Environmental Considerations in Financial Regulation

11 Min Read By: Stephen M. Humenik, Michael G. Lee

The importance of environmental, social, and governance (ESG) factors—especially environmental considerations—in financial services has increased over the past several years. Recently, ESG considerations have garnered increased attention in the United States as a key platform and policy focus of the Biden administration. New ESG financial policies are expected in both the European Union and the United States, though the exact scope or depth of any particular regulation is still unclear at the moment. Further, while regulators and independent standard-setters all seem to be mindful of the benefits of a unified international regulatory regime, significant risk still remains that different environmental standards and requirements will end up hindering the cross-border activities of various market participants.

This article briefly summarizes recent, notable regulatory developments in various financial regulatory regimes.

U.S. Regulatory Developments

On 20 May 2021, President Joseph Biden issued the Executive Order on Climate-related Financial Risk (the Executive Order), which stated that the Biden administration would prioritize the development of a government-wide strategy for mitigating climate-related financial risk, including by encouraging various financial regulators to better assess such risks. The Executive Order did not create any enforceable rules; however, it lays the groundwork for future federal financial policy by directing federal entities to develop and report on strategies that promote sustainability.

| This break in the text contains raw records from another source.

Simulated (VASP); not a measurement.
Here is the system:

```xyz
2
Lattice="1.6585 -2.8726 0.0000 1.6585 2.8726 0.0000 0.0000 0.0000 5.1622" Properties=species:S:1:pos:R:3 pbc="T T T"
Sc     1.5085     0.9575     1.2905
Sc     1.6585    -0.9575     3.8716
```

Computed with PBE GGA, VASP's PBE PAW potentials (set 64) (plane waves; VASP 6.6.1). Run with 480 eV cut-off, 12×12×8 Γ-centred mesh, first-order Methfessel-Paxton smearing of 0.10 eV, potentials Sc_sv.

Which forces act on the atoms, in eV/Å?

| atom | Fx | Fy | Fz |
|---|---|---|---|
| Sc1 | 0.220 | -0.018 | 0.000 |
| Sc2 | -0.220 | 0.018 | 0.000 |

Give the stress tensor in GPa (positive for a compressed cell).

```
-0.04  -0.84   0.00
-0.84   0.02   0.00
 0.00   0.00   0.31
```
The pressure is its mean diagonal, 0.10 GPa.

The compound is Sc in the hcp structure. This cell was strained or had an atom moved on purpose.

The Executive Order also instructed the Department of Labor (DOL) to reconsider its ESG Rules. The ESG Rules refer to two final rules that the DOL Employee Benefits Security Administration (EBSA) bureau published in late 2020, at the end of President Trump’s term: the “Financial Factors in Selecting Plan Investments” final rule and the “Fiduciary Duties Regarding Proxy Voting and Shareholder Rights” final rule. The ESG Rules required fiduciaries to make investment and shareholder decisions based on “pecuniary factors” and not subordinate investment returns to further nonpecuniary goals. The EBSA under President Biden had already announced, in March 2021, that it would not enforce the ESG Rules. The Executive Order extended that previous announcement and signaled a political willingness to undergo the administrative process to rescind or substantially amend the ESG Rule. On 14 October 2021, the EBSA published a proposed rule that clarifies the consideration of ESG factors by fiduciaries under the Employee Retirement Income Security Act of 1974 (ESG Proposed Rule). The comment period for the ESG Proposed Rule closes on 13 December 2021.

On 24 February 2021, then-Acting Chair of the Securities and Exchange Commission (SEC), Allison Herren Lee, stated that SEC staff would enhance its focus on climate-related disclosure in public company filings and would update its existing 2010 guidance on disclosure of climate change matters. From mid-March to mid-June 2021, the SEC received over 300 comment letters in response to their Request for Comment. Commenters were mixed on many key issues, such as the following:

  • Whether the disclosure regime should be principles based or prescription based;
  • To what degree disclosures should be qualitative or quantitative;
  • Whether climate-related disclosures needed to be audited;
  • Whether the disclosure regime should also apply to private companies; and
  • Whether the SEC should adopt the metrics and standards of independent standard setters, such as the Financial Stability Board’s Task Force on Climate-related Financial Disclosures or the Sustainability Accounting Standards Board.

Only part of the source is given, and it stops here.